# A HIERARCHICALLY-CONTROLLED SIMD MACHINE FOR 2D DCT ON FPGAs\*

Xizhen Xu and Sotirios G. Ziavras

Department of Electrical and Computer Engineering
New Jersey Institute of Technology
Newark, NJ 07102, USA
Email: ziavras@njit.edu

#### **ABSTRACT**

Platform FPGA devices are an attractive option for implementing parallel systems on a single chip that can be used as a coprocessor. However, the substantial communication overhead between the host workstation and the FPGAs is a major performance bottleneck. Also, mapping application to FPGAs still remains a daunting job. To address these problems, this paper describes a Hierarchical SIMD (H-SIMD) machine design with its codesign of a Hierarchical Instruction Set Architecture (HISA). Our proposed H-SIMD design uses an FPGA controller to facilitate ease of program development. It also employs a memory switching scheme to overlap communications with computations as much as possible. The 2dimensional Discrete Cosine Transform (DCT2 or 2D-DCT) is enlisted to show the effectiveness of the H-SIMD machine.

#### I. INTRODUCTION

Platform FPGAs have emerged as a new powerful SOC (System-On-Chip) computing paradigm. They are usually customized to implement computationally expensive datapaths when coupled with a host [1] [2]. Usually, the host may be a workstation while the FPGA resources form a coprocessor that communicates with the host via an I/O interface. This mechanism yields greater parallelism at run time but at the expense of higher communication overheads and a daunting algorithm mapping process.

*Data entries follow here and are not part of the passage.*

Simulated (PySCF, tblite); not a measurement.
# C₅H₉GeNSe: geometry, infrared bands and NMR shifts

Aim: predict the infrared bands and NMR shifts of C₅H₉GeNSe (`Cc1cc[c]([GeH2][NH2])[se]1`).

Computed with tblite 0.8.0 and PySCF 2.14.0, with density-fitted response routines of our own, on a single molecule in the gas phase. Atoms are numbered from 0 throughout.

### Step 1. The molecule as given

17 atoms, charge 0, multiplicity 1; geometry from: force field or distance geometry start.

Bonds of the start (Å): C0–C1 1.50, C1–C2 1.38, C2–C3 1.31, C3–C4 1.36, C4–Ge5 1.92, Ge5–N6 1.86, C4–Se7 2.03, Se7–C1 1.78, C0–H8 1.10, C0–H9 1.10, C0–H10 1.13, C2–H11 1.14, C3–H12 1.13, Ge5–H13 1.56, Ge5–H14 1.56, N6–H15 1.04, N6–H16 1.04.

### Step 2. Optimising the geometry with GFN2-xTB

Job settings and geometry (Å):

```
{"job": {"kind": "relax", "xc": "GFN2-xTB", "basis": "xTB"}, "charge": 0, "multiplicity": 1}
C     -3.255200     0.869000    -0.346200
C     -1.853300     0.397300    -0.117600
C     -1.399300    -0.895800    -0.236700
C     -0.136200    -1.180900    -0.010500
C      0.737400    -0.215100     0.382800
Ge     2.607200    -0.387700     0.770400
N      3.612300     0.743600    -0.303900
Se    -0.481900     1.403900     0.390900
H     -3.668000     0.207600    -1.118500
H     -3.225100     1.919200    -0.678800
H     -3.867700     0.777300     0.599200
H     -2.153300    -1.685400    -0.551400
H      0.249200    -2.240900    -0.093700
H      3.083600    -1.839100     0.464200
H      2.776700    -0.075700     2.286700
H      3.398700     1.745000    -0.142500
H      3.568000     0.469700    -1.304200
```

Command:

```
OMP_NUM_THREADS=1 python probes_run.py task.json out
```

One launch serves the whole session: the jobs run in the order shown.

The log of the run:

The SIMD mode of computation is suitable for data-intensive applications. Assuming a host-FPGA system, we configure the FPGA chip as an application-specific SIMD coprocessor controlled by the host. Based on HISA, application tasks are partitioned into three layers: host, FPGA, and nano-processor layers, in decreasing order of task

granularity. The host layer, at the top of the H-SIMD machine, is implemented in the workstation by a high-level language. More specifically, similar to the approach for PC clusters in [5] we suggest that an effective ISA be developed at the host layer for application domain. Frequently instructions in that domain should belong to this ISA. The invocation of these instructions is actually implemented as function calls at the host layer. These functions can take advantage of available IP cores so that the design time can be significantly reduced for the complex platform FPGA system. Existing design methodologies focus on logic synthesis without considering the structure [2] [8]. Our H-SIMD machine approach takes into account algorithm synthesis at the host layer and logic synthesis at the nano-processor layer, respectively. Another major advantage of the H-SIMD machine is the employment of a memory switching scheme for data loads/stores involving the host and the FPGAs. Switching between pairs of data memory banks overlaps operand communications with computations, thus hiding communication overheads to improve performance.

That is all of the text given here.